The Potato Index: Who’s up, down, and all around after UFC 267

UFC 267 turned out to be just as fun to watch as it looked on paper, and not just because the early start time made watching it with a bunch of donuts slightly less weird. Now a look at who raised and lowered their stock on Saturday in Abu Dhabi.

Glover Teixeira +4200
This delightful motherfucker really went and gave us the feel-good UFC title victory of the year. Goes in there a couple days after his 42nd birthday, wallops Janny B upside the head and then sinks the choke, and now he’s the UFC light heavyweight champ. Anyone still sad that Jon Jones bailed on the division? Because so far it’s been a refreshing change to see some good dudes get their chance with the belt.

Jan Blachowicz -33
Obviously it would be better to win your title fight than to lose it. But if you can’t win it? The next best thing is handling it that well. He just flat out got beat this time. It happens.

Jon Jones -56
You knew he’d have some shit to say no matter how things went. Reveling in Blachowicz’s misfortune on Twitter earned him the predictable responses that all said something along the lines of, ‘fight someone who’s not the mother of your children, bro.’ Only Jones could find a way to look bad in a division he’s not in at a fight card he didn’t compete on.

Petr Yan +518
Goddamn this guy is good at fighting. The more we see of him, the more it seems like the best bet is to get after him early. Because once he settles into a fight as the rounds wear on he starts putting together some Van Damme shit in there and then you’ve basically got no chance. As long as he can maintain his tenuous grasp on the unified rules, he’s got a very good chance to unify that bantamweight title and hold onto it for a good long while.

Cory Sandhagen -47
On paper, this looks like a two-fight losing streak for a dude who seemed like the potential future of the division a year ago. But that just goes to show you that wins and losses don’t always tell you the whole story, since you’ve got to be pretty damn good to even make it that close against a guy like Yan. Sandhagen still probably smokes 90 percent of the division. And he might have to in order to get another title shot soon.

Islam Makhachev +72
It’s starting to seem like pulling out of a fight with this dude is a smart career move. Unless you just really love getting your arm all bent out of shape while Khabib shouts encouragement from three feet away.

Dan Hooker -36
The guy’s got some stones to even take this fight under these circumstances, but that might just be another way of saying he did something dumb and paid for it. This was always going to be a tough style match-up for him. Jumping in there without a full training camp to prepare for it yields predictable results, and now there goes whatever momentum he’d created for himself.

Khamzat Chimaev +117
This dude may have cracked the code for career longevity in this sport. It involves winning quickly and taking basically zero punches in the process. Woe be unto the UFC executive who gets caught looking at his phone during this guy’s fights. Because you know he’s going to notice while he’s picking people up and carrying on a conversation with you at the same time.
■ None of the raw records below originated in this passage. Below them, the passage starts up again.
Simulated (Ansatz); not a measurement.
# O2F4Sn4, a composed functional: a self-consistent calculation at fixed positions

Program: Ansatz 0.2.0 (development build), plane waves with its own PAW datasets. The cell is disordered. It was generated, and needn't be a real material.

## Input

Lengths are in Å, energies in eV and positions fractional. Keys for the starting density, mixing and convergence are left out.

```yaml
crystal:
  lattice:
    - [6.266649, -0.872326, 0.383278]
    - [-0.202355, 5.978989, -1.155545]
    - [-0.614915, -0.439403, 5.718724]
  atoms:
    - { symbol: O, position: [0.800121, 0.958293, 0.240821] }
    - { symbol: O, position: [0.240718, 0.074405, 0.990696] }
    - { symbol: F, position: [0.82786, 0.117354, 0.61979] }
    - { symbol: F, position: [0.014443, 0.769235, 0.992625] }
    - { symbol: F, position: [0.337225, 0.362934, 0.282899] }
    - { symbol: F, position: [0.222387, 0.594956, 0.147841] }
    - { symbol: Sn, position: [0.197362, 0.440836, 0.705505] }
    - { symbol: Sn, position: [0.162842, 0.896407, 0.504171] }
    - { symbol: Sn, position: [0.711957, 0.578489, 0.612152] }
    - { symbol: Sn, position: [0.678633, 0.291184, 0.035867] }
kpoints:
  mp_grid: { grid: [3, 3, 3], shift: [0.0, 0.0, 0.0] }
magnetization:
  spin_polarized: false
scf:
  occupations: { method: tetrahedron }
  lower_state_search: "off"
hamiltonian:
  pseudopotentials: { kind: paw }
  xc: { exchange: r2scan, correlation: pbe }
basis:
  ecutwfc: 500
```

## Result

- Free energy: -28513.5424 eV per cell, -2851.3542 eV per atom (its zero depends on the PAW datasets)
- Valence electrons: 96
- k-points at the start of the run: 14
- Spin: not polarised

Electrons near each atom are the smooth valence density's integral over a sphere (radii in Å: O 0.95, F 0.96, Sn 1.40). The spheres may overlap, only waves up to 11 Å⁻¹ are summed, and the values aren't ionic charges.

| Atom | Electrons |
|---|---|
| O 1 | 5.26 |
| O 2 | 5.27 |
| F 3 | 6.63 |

All this Hasbullah shit -208
Near as I can tell the appeal here is: what if angry and violent but small? Which, fine, social media phenomenons have been built on shakier ground than that. But when you’ve got all these fighters treating him like he’s part pet and part mascot, I don’t know, it just gets weird and cloying, man.

Lerone Murphy +95
He had the best finish on the card with that knee to Mr. Finland’s dome, and he seemed pretty confident it would get him a $50,000 bonus. Apparently he forgot how often the UFC acts like prelim fighters aren’t even really eligible for those. Murphy has some legit skills and is worth keeping an eye on.

Referee Vyacheslav Kiselev -171
It’s not just that he was on some ‘if he dies, he dies’ shit in that EZ Dos Santos vs. Benoit Saint Denis fight. It’s also that he stood right there as Saint Denis told him he couldn’t see and his response was essentially: bummer but game on. Then he somehow finds it necessary to deduct a point from Dos Santos for a pretty typical accidental low blow? What a mix of under and overreactions.